Nvidia’s GTC21 kicked off yesterday and there have already been three pages of blog posts uploaded on the Nvidia news site about revelations from the show. Many of the innovations highlighted on that blog are for automotive, data centre, and the supercomputer industries – rather than PCs or games consoles, but some tech will undoubtedly drip down to consumer platforms.

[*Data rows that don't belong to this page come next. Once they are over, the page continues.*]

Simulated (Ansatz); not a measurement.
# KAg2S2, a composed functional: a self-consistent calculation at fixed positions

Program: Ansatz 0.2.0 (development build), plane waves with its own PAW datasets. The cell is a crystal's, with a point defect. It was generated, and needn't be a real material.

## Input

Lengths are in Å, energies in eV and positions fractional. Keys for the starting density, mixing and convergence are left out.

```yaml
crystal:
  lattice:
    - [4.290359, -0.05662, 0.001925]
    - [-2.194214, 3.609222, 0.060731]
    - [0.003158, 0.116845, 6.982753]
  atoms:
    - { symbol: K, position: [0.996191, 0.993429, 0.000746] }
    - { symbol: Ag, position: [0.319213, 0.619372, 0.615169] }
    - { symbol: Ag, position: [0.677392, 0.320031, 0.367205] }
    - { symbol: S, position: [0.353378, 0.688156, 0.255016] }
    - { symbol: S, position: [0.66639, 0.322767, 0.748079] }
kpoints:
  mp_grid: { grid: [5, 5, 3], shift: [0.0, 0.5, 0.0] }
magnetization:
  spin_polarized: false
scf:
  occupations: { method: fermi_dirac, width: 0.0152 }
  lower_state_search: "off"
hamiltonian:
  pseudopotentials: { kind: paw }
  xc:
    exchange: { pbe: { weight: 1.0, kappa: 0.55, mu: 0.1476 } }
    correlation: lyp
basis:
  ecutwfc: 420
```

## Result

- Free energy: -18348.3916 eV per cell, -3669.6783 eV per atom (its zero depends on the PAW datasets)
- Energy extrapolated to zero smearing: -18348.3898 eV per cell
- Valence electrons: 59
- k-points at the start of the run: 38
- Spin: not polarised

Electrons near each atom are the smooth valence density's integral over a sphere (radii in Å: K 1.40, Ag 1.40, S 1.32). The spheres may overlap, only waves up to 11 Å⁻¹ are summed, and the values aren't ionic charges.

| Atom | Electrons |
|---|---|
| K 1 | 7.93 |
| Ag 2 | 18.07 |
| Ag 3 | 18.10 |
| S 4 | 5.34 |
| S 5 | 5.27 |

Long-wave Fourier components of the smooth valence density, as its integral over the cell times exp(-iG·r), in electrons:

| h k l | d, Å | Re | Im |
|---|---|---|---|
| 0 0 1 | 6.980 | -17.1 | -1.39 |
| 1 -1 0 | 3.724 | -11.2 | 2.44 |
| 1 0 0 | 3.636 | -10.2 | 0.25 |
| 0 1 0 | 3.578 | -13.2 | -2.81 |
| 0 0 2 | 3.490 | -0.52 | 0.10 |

During his keynote, Nvidia CEO Jensen Huang seemed particularly pleased to announce that Nvidia was now a ‘three chips company’. Of course Nvidia is best known for its GPUs, but yesterday it introduced a roadmap showing regular progression goals in not just GPUs but in DPUs (data processing units) and CPUs. Between now and 2025 we are going to see this triple fork advance with Nvidia developing the Ampere GPU, BlueField DPU, and Grace CPU architectures.
I already mentioned that none of these GPU, DPU or CPU developments were targeting PCs or consoles, but specifically the Grace CPU is aimed at data centres. In this segment, Nvidia says that a Grace-based system will “deliver 10x faster performance than today’s state-of-the-art NVIDIA DGX-based systems,” which run on x86 CPUs.
Grace has the following key features:
- Next-gen Arm Neoverse core design
- NVLink 4.0 CPU-to-GPU bandwidth>900GB/s
- NVLink 4.0 CPU-to-CPU bandwidth>600GB/s
- LPDDR5x for>500GB/s
- shared CPU/GPU module
It is too early for Nvidia to provide CPU design specifics such as core counts and clocks but from the renders shared it looks like Grace will feature approx 80 CPU cores. Grace already has some significant supercomputer design wins.
Grace-Next cores will not just be data centre bound but will feature in the impressive upcoming Nvidia Drive Atlan SoC, pictured below. This powerful processor is likened to a “data centre on wheels,” and folds a vehicle’s entire compute infrastructure into a single SoC.
The image above gives you an overview of the Atlan SoC’s components and this next-gen platform is touted to “achieve an unprecedented 1,000 trillion operations per second (TOPS) of performance and an estimated SPECint score of more than 100 (SPECrate2017_int),” which is said to be “greater than the total compute in most robotaxis today”.
Nvidia’s last CPU family, the Tegra, found a way into various consoles, tablets and other smart devices. One wonders what future consumer gems will feature Grace, or Grace-Next.